Are data mindsets helping or hurting system integration?

If you’re like me and you’ve been doing software development and system integration work for a while, you remember the era before big data. Data warehouses and data marts were a thing for quite some time but unless you worked with those groups or ETL tools specifically, then data might not have played into the conversation much. Everything was about services and objects. SOAP and RPC based remoting technologies also encouraged some abstraction which, to varying extents, meant we did not call it data.

As dynamic languages, schemaless databases, big data tools like Hadoop, and REST all became more popular from 2008ish on (coincidence?), the world stopped being as focused on object/class/service design when integrating systems and more about exchanging data. It might largely be a semantic difference. I’m not sure. Sometimes I get the feeling though that we’re trying to abstract/encapsulate less than we did a decade or so ago and rather than having a reasonable focus on tell don’t ask.

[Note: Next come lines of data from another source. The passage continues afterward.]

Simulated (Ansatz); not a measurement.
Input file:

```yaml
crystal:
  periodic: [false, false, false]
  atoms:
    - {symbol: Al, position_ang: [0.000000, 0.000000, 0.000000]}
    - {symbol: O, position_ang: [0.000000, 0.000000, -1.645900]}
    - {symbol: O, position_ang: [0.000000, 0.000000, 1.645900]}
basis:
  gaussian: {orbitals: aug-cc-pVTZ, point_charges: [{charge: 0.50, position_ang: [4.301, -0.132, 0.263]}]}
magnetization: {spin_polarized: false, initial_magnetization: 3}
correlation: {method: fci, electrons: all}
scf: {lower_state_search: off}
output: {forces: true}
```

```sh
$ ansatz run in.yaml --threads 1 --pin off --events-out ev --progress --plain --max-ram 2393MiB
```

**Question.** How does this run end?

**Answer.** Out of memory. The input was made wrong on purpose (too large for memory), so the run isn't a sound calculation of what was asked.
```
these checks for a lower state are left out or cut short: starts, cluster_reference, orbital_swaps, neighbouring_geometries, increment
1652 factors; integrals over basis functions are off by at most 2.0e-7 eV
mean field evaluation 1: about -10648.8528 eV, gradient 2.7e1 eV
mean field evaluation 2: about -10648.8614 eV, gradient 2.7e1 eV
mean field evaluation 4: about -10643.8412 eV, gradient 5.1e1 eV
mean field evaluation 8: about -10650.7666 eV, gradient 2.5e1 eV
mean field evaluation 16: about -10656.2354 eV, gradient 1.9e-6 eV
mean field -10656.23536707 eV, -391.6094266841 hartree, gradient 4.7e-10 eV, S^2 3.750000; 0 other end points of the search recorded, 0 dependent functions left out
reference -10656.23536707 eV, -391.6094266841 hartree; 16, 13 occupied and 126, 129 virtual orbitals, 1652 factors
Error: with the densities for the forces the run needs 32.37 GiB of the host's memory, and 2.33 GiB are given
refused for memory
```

The problem then, if that’s what we’re doing, is that we’re going backwards towards a pre-RPC model of system integration, where integrating with another system meant copying data to/from it or heaven forbid, reaching into its own database and making the schema a contract between systems. On the other hand, it’s also possible that improved analytics capabilities from storing all of that data some place plus some of the above technologies are also driving better vertical application and system integration requirements. I haven’t seen a huge change in my projects but I also might have a limited sample set.

My recommendation when brainstorming system integrations for passing data from A to B, is to consider events and context about what is happening to “the data.” You may find that the REST resources you build end up representing something different than what you started with.